M0UNTAIN 0F C0DE

Iron Bloom - Organic Map Generation

devlog project

The very first iteration of the map generator was as basic as it gets. Generate a random width/height, fill with floors tiles, cover the perimeter in walls, select random floor tiles for the player and a chest. It worked, but it obviously didn't make for engaging game play.

I wanted the room generation to be deterministic but organic, rooms, corridors, nooks, dead ends, etc. Some research later turned up the Random Walk algorithm. This probably should've been obvious to me, because I'd used it on my visual hash project.

It's a deceptively simple algorithm:

  1. Place a floor tile
  2. Take a step in a random direction
  3. goto 1

Run this a couple of hundred times, ignore all the times it 'walked' back on itself, and you end up with a surprisingly natural result.

The nature of the algorithm is such that every tile is guaranteed to be reachable from every other tile.

It did create a challenge when placing doors. Picking a random wall was no longer even close to good enough. The number of corners almost guaranteed that a door would be placed in an inaccessible location.

The only places a door makes sense are walls which have floor and void neighbouring tiles (north, south, east and west). This was easily achieved by filtering all wall tiles for these conditions.

Iterative Generation

Initially the idea was that the player could only see the current room. Moving to another room would hide the previous one. This side stepped the need to make rooms to 'fit' together when navigating, but this was no longer necessary. Each room could easily connect to the next.

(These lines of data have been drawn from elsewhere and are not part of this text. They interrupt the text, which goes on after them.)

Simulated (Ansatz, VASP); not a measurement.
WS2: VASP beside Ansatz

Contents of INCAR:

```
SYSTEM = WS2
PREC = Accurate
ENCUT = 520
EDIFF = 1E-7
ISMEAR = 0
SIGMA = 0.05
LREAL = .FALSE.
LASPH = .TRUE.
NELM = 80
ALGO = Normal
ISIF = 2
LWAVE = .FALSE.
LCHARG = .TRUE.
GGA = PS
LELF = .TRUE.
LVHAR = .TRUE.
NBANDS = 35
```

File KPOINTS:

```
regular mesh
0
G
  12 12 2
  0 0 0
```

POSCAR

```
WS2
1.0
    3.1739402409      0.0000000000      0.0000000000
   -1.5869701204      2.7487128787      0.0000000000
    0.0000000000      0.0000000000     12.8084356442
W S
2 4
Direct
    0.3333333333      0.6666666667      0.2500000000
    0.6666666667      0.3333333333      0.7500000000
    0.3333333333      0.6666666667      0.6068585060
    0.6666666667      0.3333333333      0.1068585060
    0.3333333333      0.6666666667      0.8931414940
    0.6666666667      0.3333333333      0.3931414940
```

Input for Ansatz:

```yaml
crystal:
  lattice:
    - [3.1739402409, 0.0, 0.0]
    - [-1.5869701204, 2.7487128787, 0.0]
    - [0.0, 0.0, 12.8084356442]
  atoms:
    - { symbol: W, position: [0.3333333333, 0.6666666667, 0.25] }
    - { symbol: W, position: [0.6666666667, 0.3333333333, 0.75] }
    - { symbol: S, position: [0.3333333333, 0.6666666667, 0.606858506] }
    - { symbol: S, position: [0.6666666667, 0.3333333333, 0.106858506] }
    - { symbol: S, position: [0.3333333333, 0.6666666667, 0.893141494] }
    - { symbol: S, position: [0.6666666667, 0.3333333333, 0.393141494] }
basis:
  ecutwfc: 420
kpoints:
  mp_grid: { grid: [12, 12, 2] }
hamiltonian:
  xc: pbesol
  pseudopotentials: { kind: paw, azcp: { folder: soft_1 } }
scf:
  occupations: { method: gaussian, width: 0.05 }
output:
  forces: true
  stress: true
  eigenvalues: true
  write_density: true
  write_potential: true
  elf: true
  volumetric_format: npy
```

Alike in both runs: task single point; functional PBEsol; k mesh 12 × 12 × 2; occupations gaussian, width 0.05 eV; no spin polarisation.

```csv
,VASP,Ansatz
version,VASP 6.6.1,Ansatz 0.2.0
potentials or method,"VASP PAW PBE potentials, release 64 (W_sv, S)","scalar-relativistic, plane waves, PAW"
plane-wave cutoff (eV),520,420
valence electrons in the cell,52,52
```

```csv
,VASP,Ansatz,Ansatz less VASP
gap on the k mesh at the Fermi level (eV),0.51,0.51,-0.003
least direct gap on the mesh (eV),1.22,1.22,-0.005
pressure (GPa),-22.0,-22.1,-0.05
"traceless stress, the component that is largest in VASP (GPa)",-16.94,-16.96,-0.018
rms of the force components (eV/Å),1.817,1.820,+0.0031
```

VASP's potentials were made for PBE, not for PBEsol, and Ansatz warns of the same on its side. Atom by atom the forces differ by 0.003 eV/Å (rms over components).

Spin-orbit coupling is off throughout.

A condition in the wandering algorithm was all that was needed:

  1. Select a random direction to move
  2. If the destination tile is not empty: goto 1
  3. Take a step and place a floor tile
  4. goto 1

Now walking through a door reveals a whole new piece of the map alongside the current one. This does mean that the map could grow infinitely, but I have some ideas to limit that.

Biases

While testing the generation, I noticed that it felt a bit cramped. Each new room was almost always a blob, very few corridors and little distance covered. I added a bias to the direction selection to slightly favour directions which headed away from the maps' origin. This helped a lot.